In the High Peaks

Sunday, February 9, 2014

Books That Consume: Philbrick's The Mayflower and Sue Grafton: The Secret Rooms Tomorrow

I do apologize: My original header noted that I was going to comment on "The Secret Rooms and Downton." I can't do that today, though I'd like to tomorrow. I have The Secret Rooms from the library, and after reading 40 pages or so, I realized I had to order my own copy, which I did. I hope it arrives soon!

As I said to a close reading friend on Friday, after we had a pleasant sharing of a few mutual miseries, "Thank heavens for books!" She agreed wholeheartedly, and off we went, discussing every book that had crossed our paths in the past two weeks. Anne again encouraged me to pick up the first novel in Bernard Cornwell's saga of England in the "Way Back" era. Well, how far back? The Last Kingdom, the first novel in a seven-book series, deals with the Saxons ousting the "Danes" (or the Vikings) from England. I haven't started reading it yet, though I downloaded it for three dollars and want to get to it soon. I've redeveloped a long-lost love for historical fiction, and because I know Anne's reading tastes so well, I figured this one was well worth a go. Have you read a novel by Cornwell?

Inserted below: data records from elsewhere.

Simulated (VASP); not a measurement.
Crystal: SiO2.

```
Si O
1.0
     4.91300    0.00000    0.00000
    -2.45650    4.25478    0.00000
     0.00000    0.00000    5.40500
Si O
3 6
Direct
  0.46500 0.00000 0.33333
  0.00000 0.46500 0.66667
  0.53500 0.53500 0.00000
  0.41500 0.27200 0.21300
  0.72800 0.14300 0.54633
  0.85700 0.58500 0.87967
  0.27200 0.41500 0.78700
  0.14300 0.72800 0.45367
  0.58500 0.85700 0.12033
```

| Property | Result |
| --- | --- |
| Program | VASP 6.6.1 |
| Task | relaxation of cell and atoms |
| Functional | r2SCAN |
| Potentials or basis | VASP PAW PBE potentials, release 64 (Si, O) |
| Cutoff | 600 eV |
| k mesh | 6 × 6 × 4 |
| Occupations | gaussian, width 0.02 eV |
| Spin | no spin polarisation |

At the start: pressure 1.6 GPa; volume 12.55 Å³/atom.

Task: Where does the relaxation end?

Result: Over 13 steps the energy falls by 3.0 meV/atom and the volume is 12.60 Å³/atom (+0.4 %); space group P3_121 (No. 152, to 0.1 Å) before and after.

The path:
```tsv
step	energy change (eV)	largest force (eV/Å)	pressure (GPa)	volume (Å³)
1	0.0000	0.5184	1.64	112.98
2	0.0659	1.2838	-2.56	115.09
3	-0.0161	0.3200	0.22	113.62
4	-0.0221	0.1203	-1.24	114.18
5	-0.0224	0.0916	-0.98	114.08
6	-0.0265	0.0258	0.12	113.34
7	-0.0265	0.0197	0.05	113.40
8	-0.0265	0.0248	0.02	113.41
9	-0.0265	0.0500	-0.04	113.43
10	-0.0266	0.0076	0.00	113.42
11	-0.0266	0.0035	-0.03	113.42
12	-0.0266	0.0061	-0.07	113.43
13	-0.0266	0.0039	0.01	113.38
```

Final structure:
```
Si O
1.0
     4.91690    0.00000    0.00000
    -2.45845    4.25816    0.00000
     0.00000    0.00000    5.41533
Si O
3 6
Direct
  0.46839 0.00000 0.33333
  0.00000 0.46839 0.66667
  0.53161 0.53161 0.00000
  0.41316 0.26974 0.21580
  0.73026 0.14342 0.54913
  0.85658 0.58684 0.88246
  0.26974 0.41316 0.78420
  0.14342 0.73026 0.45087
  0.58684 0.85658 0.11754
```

But!!! As of this week, I am in the midst of other TBR-pile reading fodder. I bought Nathaniel Philbrick's The Mayflower: A Story of Courage, Community, and War, because of the excellent reviews that appeared when the book was first published in 2006. I was especially intrigued that Philbrick included in his history of the "Pilgrims," the rebel Puritans who landed in the New World in 1620, the story of King Phillip's War, the horrendous war between the second-generation of colonists and Native Americans later in the 17th century (1670s), which profoundly altered 17th-century New England colonial society.

Millions of Americans can trace their ancestry to one or more Mayflower passengers, so it's not at all unusual that I, who hail from Massachusetts, am descended from one non-Pilgrim Mayflower pioneer, Edward Doty, who was an indentured servant to the non-Pilgrim Stephen Hopkins and his family. Doty was not a happy servant, and before his seven years' of indenture was up, he broke loose from Hopkins. As Philbrick makes clear, Hopkins was a loose cannon in every way. He had already ventured to the New World before his Mayflower passage. In 1609, when the ship he was on ran aground and broke up off Bermuda, he mutinied along with several other passengers. He had a reputation as a troublemaker, but then so did Edward Doty, my ancestor. But doesn't that make sense? Doesn't it seem plausible that the people most likely to risk their lives in a New World venture would have brio, chutzpah, and be overly brazen? In England the Pilgrims were considered religious radicals. Philbrick has done a masterful job of research and writing. I have especially appreciated the details he's brought to the narrative. A top-rate historical narrative!!

And I'm appreciating Sue Grafton's B is for Burglar. Her detective Kinsey Millhone is quirkier than ever in this, the second novel in her alphabetic crime-detective series. Kinsey is even more searing (and uproariously funny) in her scathing metaphoric characterizations of everyone she meets. I do burst out laughing, but I think eventually Kinsey must adjust her misanthropic view of all humanity. Very, very fun to read, though!


  1. There were Doty's in the mid Michigan town I grew up in. They were a family of florists so they've settled down since the beginning of the USA. Interesting post.

    1. It seems that lots of the Dotys in America go back to Edward, though not all. There is even an Edward Doty Society, I believe, as there are for just about every Mayflower passenger who lived to have surviving "issue" in America. The book is absolutely riveting.